Another day, another personal award for Kentucky freshman Anthony Davis.
This one came with a pretty sweet team trophy as well.
Davis, despite making just one field goal, was named Most Outstanding Player after Kentucky beat Kansas to win the national title on Monday night.
The 6-foot-10 forward, who is likely to go pro after winning most of the country's player of the year awards, had six points in the 67-59 win but filled the rest of the stat sheet with 16 rebounds, five assists, six blocks and three steals.
"He's terrific," said Kansas coach Bill Self, who also saw Davis play Nov. 15 when his team lost to Kentucky at Madison Square Garden in both teams' second game of the season.
Thomas Robinson, the All-American forward for Kansas who made headlines a day before the national championship game when he said Davis was just a player, not Superman, stuck to his guns on Monday even as he lauded the Kentucky star for his impact on the outcome.
"I still don't think he's Superman. Just a great player," said Robinson, who scored 18. "He's not Superman. I mean, I didn't mean anything disrespectful by it. As a competitor, I'm not going to sit here and give all my praise to another player I got to go against. Like I say, Anthony is a great player. You see he impacted the game without even scoring today. That's just what he does."
Davis' only field goal of the game came on a jumper from the left side late in the second half to give Kentucky a 15-point lead. Kansas followed with a 13-3 run and got within 62-57 on Robinson's free throws with 1:37 remaining, but the rally fell short.
The shot Davis hit -- maybe the last in his college career -- "was one of the biggest baskets of the game," Self said.

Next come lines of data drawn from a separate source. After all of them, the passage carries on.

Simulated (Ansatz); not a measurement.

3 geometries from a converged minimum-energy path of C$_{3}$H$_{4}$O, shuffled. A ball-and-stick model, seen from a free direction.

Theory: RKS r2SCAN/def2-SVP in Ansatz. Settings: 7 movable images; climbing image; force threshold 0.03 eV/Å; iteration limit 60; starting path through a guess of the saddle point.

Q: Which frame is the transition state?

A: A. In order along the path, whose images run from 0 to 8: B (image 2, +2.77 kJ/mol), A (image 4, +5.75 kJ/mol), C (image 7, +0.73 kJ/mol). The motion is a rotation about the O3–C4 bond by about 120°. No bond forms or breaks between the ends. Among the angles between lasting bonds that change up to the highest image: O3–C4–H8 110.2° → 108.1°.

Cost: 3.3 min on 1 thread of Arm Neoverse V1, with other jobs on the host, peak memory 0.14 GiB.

Afterward, Davis said he hasn't decided whether or not to declare for the NBA Draft or remain at Kentucky, where head coach John Calipari would sure like to have him back.
"We have until April 29th to decide," said Davis. "I'm going to wait, sit down with my coach, sit down with my family, see what the best decision is for me."
It's probably safe to guess where Kansas, and the rest of college basketball's best teams, hope he lands: in a suit and tie as an NBA lottery pick.